And I realize there is a falacy in my argument of interchanging urban area with overall density, but I think they're close enough. :)

Louisville is actually officially listed at 560k but in the census they say list it as "Louisville-Jefferson County." However, that 560k leaves out 140k people which is so substantial it is such a misnomer to say it is "merged." Those 140k live in incorpoarted suburbs that the city was not allowed to count in its "official" population according to the census, even though the city provided them with survices and they pay Louisville Metro taxes!!! The city is extremely angry about this because you cannot list it as "Louisville-Jefferson" if it leaves out 140k people and 100 or so square miles.

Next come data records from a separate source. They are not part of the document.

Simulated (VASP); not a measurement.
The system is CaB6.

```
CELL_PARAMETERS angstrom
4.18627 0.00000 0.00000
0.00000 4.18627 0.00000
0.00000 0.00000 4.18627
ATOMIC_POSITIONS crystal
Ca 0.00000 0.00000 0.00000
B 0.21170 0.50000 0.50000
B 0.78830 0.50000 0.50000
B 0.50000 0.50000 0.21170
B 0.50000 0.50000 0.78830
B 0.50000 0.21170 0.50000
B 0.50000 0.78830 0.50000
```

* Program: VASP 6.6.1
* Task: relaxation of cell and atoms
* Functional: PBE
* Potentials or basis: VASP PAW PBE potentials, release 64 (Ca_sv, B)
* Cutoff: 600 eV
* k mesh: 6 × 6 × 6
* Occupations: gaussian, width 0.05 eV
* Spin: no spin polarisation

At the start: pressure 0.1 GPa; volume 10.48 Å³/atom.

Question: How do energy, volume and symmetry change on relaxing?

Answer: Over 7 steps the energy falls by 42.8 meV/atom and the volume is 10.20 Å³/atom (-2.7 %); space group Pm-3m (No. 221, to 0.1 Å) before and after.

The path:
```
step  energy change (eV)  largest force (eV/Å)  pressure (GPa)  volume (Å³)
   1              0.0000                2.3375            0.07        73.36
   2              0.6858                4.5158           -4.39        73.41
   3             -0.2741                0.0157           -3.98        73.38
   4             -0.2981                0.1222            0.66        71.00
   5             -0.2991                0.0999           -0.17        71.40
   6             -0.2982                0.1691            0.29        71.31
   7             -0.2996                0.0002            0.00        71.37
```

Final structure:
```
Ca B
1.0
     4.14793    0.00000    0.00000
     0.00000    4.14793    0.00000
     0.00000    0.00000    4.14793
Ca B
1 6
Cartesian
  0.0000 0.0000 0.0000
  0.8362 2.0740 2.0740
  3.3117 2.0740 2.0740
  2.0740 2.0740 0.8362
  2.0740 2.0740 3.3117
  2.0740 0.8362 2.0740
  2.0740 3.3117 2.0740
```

Almost every inch of developable land where those 560k people live is accounted for. Louisville's county, Jefferson, has 700k people in 385 square miles, and I believe around 5% of that area is water. As I have said on here for a long time, Louisville is a substantially larger and denser cities than places like Jax or OKC. Sure the metros are similar now, but Louisville just looks and feels like a much bigger city (bc it always has been historically) if you are just driving around. Comparing the density in Louisville to that in OKC is like trying to compare the density of Louisville to Chicago. I just cannot emphasize that point enough.

I am fully convinced that Louisville will probably never be known like it should until the city wakes up and gets pro sports here, something that should of happened with the Grizz and Hornets...but thats a different story.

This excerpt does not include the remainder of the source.